This option limits the ArangoDB edge [cache](programs-arangod-cache.html) to 10
MB. If you do not have a graph use-case and do not use edge collections, it is
possible to use the minimum without a performance impact. In general, this
should correspond to the size of the hot-set.

In addition to all buffers, a query will use additional memory during its
execution, to process your data and build up your result set. This memory is
used during the query execution only and will be released afterwards, in
contrast to the held memory for buffers.

Query Memory Usage
------------------

By default, queries will build up their full results in memory. While you can
fetch the results batch by batch by using a cursor, every query needs to compute
the entire result first before you can retrieve the first batch. The server
also needs to hold the results in memory until the corresponding cursor is fully
consumed or times out. Building up the full results reduces the time the server
has to work with collections at the cost of main memory.

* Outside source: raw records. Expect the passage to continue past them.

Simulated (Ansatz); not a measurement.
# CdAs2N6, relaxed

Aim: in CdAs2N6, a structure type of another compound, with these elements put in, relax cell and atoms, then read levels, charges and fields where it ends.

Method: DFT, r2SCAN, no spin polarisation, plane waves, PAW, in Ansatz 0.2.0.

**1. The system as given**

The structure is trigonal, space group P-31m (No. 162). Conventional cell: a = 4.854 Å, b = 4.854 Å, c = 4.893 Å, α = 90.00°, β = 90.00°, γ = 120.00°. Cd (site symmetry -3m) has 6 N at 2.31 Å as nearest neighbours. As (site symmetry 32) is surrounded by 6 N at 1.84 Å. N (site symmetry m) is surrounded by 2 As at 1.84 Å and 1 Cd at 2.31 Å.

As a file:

In ArangoDB version 3.4 we introduced
[streaming cursors](release-notes-new-features34.html#streaming-aql-cursors) with
somewhat inverted properties: less peak memory usage, longer access to the
collections. Streaming is possible on document level, which means that it can not
be applied to all query parts. For example, a *MERGE()* of all results of a
subquery can not be streamed (the result of the operation has to be built up fully).
Nonetheless, the surrounding query may be eligible for streaming.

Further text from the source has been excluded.